The petitioner has the burden of proving the will was the product of undue influence. The influence exerted must amount to a moral coercion which restrained the decedent’s independent action and destroyed his free agency, or which constrained him to do something against his wishes (Matter of Walther, 6 NY2d 49, 53 [1959]). The petitioner did not present any substantial evidence to meet that burden. Mere conjecture and speculation is not enough to rise to the level of exercising undue influence.

Accordingly, the petitioner cannot void the trust documents based on undue influence, upon a motion for summary judgment.

Mental Capacity

A determination of whether or not trust documents should be voided based on the settler’s lack of mental capacity requires a much greater analysis of the facts and the law. It has been ingrained in the minds of attorneys that the requisite mental capacity to write a will is the lowest form of mental capacity amongst all legal documents. However, in order to determine the mental capacity standard, this court must first determine *844whether the documents executed are more comparable to a will, therefore requiring a minimal mental capacity, or whether they are more similar to a contract, therefore requiring a higher mental capacity. (Matter of ACN, 133 Misc 2d 1043 [1986]; Matter of Rosen, 17 Misc 3d 1103[A], 2007 NY Slip Op 51818[U] [2007].) It is abundantly clear after reviewing the documents executed by the decedent that they are more comparable to a contract and therefore require a higher mental capacity than that of a will. The controlling standard in evaluating decedent’s capacity is not the lower standard for a testamentary instrument, but is rather the higher contract standard of capacity, which focuses on whether the person was able to understand the nature and consequences of a transaction and make a rational judgment concerning it (Matter of Goldberg, 153 Misc 2d 560 [1992]).

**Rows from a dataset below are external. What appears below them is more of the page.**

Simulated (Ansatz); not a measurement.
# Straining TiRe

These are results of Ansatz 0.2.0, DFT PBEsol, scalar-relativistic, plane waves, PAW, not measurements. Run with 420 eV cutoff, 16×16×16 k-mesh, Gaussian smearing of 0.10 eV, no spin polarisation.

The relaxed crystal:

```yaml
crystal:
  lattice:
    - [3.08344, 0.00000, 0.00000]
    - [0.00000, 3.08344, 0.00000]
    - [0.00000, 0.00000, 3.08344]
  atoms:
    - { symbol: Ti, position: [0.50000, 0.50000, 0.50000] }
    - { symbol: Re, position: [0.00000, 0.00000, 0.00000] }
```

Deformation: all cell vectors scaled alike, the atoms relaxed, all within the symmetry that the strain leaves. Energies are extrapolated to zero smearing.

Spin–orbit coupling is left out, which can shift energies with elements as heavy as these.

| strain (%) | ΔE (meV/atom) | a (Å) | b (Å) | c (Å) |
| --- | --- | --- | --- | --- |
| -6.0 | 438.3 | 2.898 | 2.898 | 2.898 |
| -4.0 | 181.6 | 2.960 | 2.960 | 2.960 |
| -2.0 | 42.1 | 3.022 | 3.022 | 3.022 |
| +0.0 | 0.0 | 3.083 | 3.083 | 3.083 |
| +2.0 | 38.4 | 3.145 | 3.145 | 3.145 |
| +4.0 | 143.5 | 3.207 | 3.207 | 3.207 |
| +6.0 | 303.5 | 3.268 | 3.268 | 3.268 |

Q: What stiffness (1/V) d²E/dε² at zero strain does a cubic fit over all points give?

The next step in this analysis is to ascertain who bears the burden of proving or disproving whether the decedent had the proper mental capacity to execute the trust documents. Unlike testamentary capacity with respect to wills, where the proponent of a will bears the burden of proving testamentary capacity, with a trust document, the burden of proving incapacity is on the one who asserts it (Matter of Goldberg, 153 Misc 2d 560 [1992], citing Matter of Obermeier, 150 AD2d 863 [1989]).

Finally, the application of the facts to the law will determine whether or not the decedent had the requisite mental capacity to enter into the trust agreement and transfer the deed and other assets into the trust. At first glance, a peculiarity arises in that the decedent, as the grantor, created a supplemental needs trust naming herself as a lifetime beneficiary holding a life estate in her marital property, which she deeded to the trust. That is not to say the decedent did not understand the terms of the trust agreement upon execution, but the question arises as to why a supplemental needs trust was chosen as the vehicle to safeguard her finances. “Unless the grantor is free from disability to establish a trust, the attempt is void or voidable.” (76 Am Jur 2d, Trusts § 49.)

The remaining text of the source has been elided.